What Is an ASPX File?

Open an Active Server Page Extended file with a web browser or text editor

What to Know

  • An ASPX file is an Active Server Page Extended file.
  • Open one with your web browser or a text editor like Notepad++.
  • Convert to HTML, ASP, and other similar formats using Visual Studio.

This article explains what ASPX files are and how they're used, what to do if you download one by mistake, and how to convert one to a more usable format.

What Is An ASPX File?

A file with the ASPX file extension is an Active Server Page Extended file that's designed for Microsoft's ASP.NET framework. It's also called a .NET web form. Although they look fairly similar, ASPX files aren't the same as Web Handler files that end in ASHX.

A web server generates these files, and they and contain scripts and source codes that help communicate to a browser how a web page should be opened and displayed.

Person looking at aspx files on a computer

Derek Abella / Lifewire

More often than not, you'll probably only see this extension in a URL or when your browser accidentally sends you an ASPX file instead of the one you thought you were downloading.

How to Open Downloaded ASPX Files

If you've downloaded an ASPX file and expected it to contain information (like a document or other saved data), it's likely that something is wrong with the website, and instead of generating usable information, it provided this server-side file instead.

In that case, one trick is to simply rename it to whatever you expect it to be. For example, if you expected a PDF version of a bill from your online bank account, but instead got a file with this file extension, rename it to bill.pdf and then open that. If you expected an image, rename it to image.jpg. You get the idea.

Screenshot showing how to change the file extension of an ASPX file to PDF
Renaming ASPX to PDF.

To rename a file's extension, your computer has to be set up to show the file extension. This is explained in our What Is a File Extension? article.

The issue here is that sometimes the server (the website you're getting the file from) doesn't properly name the generated file (the PDF, the image, the music file, etc.) and present it for downloading as it should. You're just manually taking that last step.

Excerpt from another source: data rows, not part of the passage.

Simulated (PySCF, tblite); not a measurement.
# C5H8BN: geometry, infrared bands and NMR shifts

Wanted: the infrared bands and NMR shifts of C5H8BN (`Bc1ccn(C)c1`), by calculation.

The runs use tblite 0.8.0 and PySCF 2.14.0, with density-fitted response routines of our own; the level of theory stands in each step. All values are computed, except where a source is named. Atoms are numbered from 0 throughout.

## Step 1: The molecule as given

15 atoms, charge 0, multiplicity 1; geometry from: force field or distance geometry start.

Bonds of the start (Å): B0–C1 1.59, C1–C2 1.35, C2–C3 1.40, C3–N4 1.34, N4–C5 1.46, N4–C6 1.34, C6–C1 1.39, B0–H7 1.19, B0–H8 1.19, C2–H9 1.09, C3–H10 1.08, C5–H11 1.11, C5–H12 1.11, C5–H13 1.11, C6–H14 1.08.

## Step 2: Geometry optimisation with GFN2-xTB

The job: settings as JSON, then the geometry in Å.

You can't always change a file extension to something else and expect it to work under the new format. This case with a PDF file and the ASPX file extension is a very special circumstance because it's basically just a naming error that you're fixing.

Sometimes the cause of this problem is browser or plug-in related, so you might have luck loading the page that's generating the ASPX file from a different browser than the one you're using now. For example, if you're using Edge, switch to Chrome or Firefox.

How to Open Other ASPX Files

Seeing a URL with ASPX at the end, like this one from Microsoft, means the page is being run in the ASP.NET framework:

https://www.microsoft.com/web/downloads/platform.aspx

There's no need to do anything to open this type of file because your browser does it for you.

When the browser displays the page, it looks completely normal; this is what the source code behind the page looks like in that example:

Screenshot of the text behind an ASPX web page
ASPX Sample Text.

The actual code in the file is processed by the web server and can be coded in any program that codes in ASP.NET. Microsoft's Visual Studio is one free program you can use to open and edit these files. Another tool, although not free, is the popular Adobe Dreamweaver. Sometimes, an ASPX file can be viewed, and its contents edited, with one of these free text file editors.

Many URLs end in default.aspx because that file serves as the default web page for Microsoft IIS servers (i.e., that's the page that opens when a user requests the site's root web page). It can, however, be changed to a different file by an admin.

How to Convert an ASPX File

ASPX files have an explicit purpose. Unlike images, like PNGs or JPGs, where a file conversion retains compatibility with most image editors and viewers, ASPX files will stop doing what they're meant to do if you convert them to other file formats.

Converting one to HTML, for example, will certainly make the HTML result look like the ASPX web page. However, since the elements of the ASPX file are processed on a server, you can't use them properly if they exist as HTML, PDF, JPG, or any other file you convert them to.

Given that there are programs that use ASPX files, you can save one as something else if you open it in an appropriate editor. Visual Studio, for example, can save one to HTML, ASP, WSF, VBS, ASMX, JS, etc.

Still Can't Open It?

Be careful to avoid confusing other similarly named file extensions for one that ends with .ASPX.

For example, ASX files look like they might be related, but they could actually be index files that only work within the context of the Alpha Anywhere platform.

FAQ
  • How do you open ASPX files on Android?

    To turn an ASPX file into a PDF for viewing on an Android, open the file as normal, go to File > Print and choose to print as a PDF.

  • How do you open an ASPX file on a Mac?

    Microsoft has a Mac version of its Visual Studio software, which allows you to open ASPX files on that platform. Download and install Visual Studio for Mac on Microsoft's website.

  • How do you create an ASPX file using inline code instead of code behind?

    To use inline code, create a new web page on your website in Visual Studio and make sure Place code in separate file is unchecked.